The Central Bank of Nigeria (CBN) under the leadership of the suspended governor, Godwin Emefiele, places a high premium on the diversification of Nigeria’s foreign exchange earnings through non-oil exports.

With crude oil accounting for over 90 percent of its foreign exchange earnings, the Nigerian economy goes into severe shocks and recessions each time the oil market is depressed.

In a bid to reverse the ugly trend, In February 2022, the apex bank in collaboration with the Bankers’ Committee, unveiled a programme to boost non-oil exports and reparation of their proceeds.

Tagged: RT 200 Non-Oil Exports Proceeds Repatriation Programme (RT200), the scheme aims to raise $200 billion in FX earnings from non-oil proceeds over the next three to five years. It is being implemented in close collaboration with the commercial banks.

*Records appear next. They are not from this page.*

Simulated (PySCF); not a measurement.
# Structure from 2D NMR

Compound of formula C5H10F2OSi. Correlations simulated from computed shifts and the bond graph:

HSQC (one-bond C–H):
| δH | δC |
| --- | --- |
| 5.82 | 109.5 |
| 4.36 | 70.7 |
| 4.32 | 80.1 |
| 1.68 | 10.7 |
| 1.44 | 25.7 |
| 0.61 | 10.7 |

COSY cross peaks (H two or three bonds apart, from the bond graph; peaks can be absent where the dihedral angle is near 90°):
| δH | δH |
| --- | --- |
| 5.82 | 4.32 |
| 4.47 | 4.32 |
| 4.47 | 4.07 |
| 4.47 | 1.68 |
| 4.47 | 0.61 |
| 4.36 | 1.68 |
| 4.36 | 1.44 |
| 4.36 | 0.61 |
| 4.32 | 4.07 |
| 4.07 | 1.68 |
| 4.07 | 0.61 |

At the core of the programme is a rebate scheme that is designed to incentivise non-oil exporters to repatriate their FX earnings and sell such earnings in the FX market. So, for every dollar repatriated and sold in the I&E (investors and exporters) window to third parties, the exporter shall receive N65 and for every dollar repatriated and sold into the I&E for own use, the exporter receives N35.

The idea is for the country to earn more stable and sustainable FX inflows in order to insulate the economy from shocks and FX shortages. Africa’s largest economy has plunged into two recessions in the last eight years following steep dives in oil prices.

Unlike other incentive schemes, RT 200 focuses mainly on exports of finished and semi-finished goods wholly/partly processed or manufactured in Nigeria and export of goods and services (IT and creative businesses) that are permissible and excluded under existing export prohibition list.

What this means is that Innoson vehicles, Dangote Urea fertiliser and many other goods manufactured in-country are eligible for this incentive.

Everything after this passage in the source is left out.